Earlier this week, a link began making the rounds of my social circle of bookish, introverted ladies. Lucy Maud Montgomery‘s Anne of Green Gables, the classic book series about the heroine of awkward female adolescents, has a new cover.
This in and of itself isn’t horrible. New editions and covers come out often enough to freshen things up and appeal to a new generation. But this…this is just…well, have a look:
As I’m sure you can imagine, the aforementioned horrified social circle clutched their cardigans, then ran back to our Lady of Shalott reenactments because no one understands.
Let me explain to the uninitiated/socially well-adjusted why this is terrible. The most glaring problem with this cover is that Anne Shirley is a redhead. This really isn’t open for interpretation. Her red hair is described fairly plainly in the book and Gilbert Blythe always used to tug on her braids and called her “Carrots” to tease her.
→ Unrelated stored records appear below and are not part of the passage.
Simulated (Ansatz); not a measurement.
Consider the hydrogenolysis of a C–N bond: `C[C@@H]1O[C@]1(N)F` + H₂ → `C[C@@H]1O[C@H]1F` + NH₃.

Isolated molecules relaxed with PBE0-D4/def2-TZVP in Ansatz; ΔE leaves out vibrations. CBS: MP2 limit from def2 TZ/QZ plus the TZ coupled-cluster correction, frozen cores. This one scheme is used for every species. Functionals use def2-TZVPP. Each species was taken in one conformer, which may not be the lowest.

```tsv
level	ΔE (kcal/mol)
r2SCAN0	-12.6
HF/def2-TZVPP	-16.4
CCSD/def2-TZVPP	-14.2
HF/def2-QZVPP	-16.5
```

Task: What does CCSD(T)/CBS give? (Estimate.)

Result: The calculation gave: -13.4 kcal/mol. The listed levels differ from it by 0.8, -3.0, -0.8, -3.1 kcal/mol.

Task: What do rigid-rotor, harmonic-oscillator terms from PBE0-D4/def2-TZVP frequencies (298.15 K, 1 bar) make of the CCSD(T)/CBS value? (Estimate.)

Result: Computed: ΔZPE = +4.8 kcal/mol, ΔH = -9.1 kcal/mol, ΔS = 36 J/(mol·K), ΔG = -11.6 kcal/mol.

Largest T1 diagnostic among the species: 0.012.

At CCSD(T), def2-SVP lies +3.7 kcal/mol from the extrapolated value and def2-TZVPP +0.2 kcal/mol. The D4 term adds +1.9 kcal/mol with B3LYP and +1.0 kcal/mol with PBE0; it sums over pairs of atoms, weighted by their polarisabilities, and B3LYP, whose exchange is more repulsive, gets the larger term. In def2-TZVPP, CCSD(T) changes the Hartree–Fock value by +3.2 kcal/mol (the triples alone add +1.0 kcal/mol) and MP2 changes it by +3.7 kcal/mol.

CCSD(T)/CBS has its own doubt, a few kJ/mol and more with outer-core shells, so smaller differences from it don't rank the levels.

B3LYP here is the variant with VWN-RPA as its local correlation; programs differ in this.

Generally, I don’t really like having a depiction of the character on the cover of a book because my brain tends to stick with that mental image instead of forming its own while reading. So, for me, there would be an obvious disconnect between the image of the girl on the cover and the description of Anne in the books if I was reading them for the first time. However, giving Anne a different hair color isn’t REALLY what pisses me off the most about this whole thing because yes, artistic license and all of that. (Though I *did* want to distance myself from the bungholes who got all bent of shape about Rue being black in the Hunger Games movie. Those people were just racists. And I am not racist against attractive young blonde women.)
It’s really important for people to see people like themselves portrayed positively in the media that we consume. As much as we like to think that we are unaffected by depictions of ourselves, I can tell you that it was a total game-changer for this redheaded and awkward young girl to read about redheaded and awkward Anne. Seeing how she overcame her mistakes and trials, and embraced her unique physical and personal qualities and carved out a great life for herself was the shot in the arm that I needed at that time in my life. (Plus, a few years ago I found a small bottle of ipecac at work. I swooned to coworkers about how Anne saved Diana’s little sister Minnie May when she had the croup by giving her ipecac, and brushed off the weird looks I received because ANNE WAS A HERO THAT DAY. And, no, I did not have sex until I was 18. Why do you ask?)
So while it may seem like no big deal to make this kind minor physical change, it’s sending a pretty powerful message to the girls who identify with Anne. It’s saying, “Sure, Anne is able to find a place for herself in the world despite being ‘different,’ but really the best thing to do is be conventionally beautiful. So, get on that.”
The other aspect of this cover that really makes me squirm is how it’s kind of, well, sexy. The woman’s hair is tousled and she has a knowing, come-hither expression. And again, this is fine in plenty of other contexts but is just so wrong for this book. Aside from the fact that the Anne of Green Gables take place in the rather uptight Victorian era, Anne is a young girl who is more concerned with constructing her own romantic version of the world than she is with, you know, looking hot. Even as she becomes an adult, she retains this outlook which is part of her charm.
Sadly, this cover is yet another sexualization of a children’s/young adult character. Haven’t we had enough of that? And isn’t this a particularly stupid application of that trend?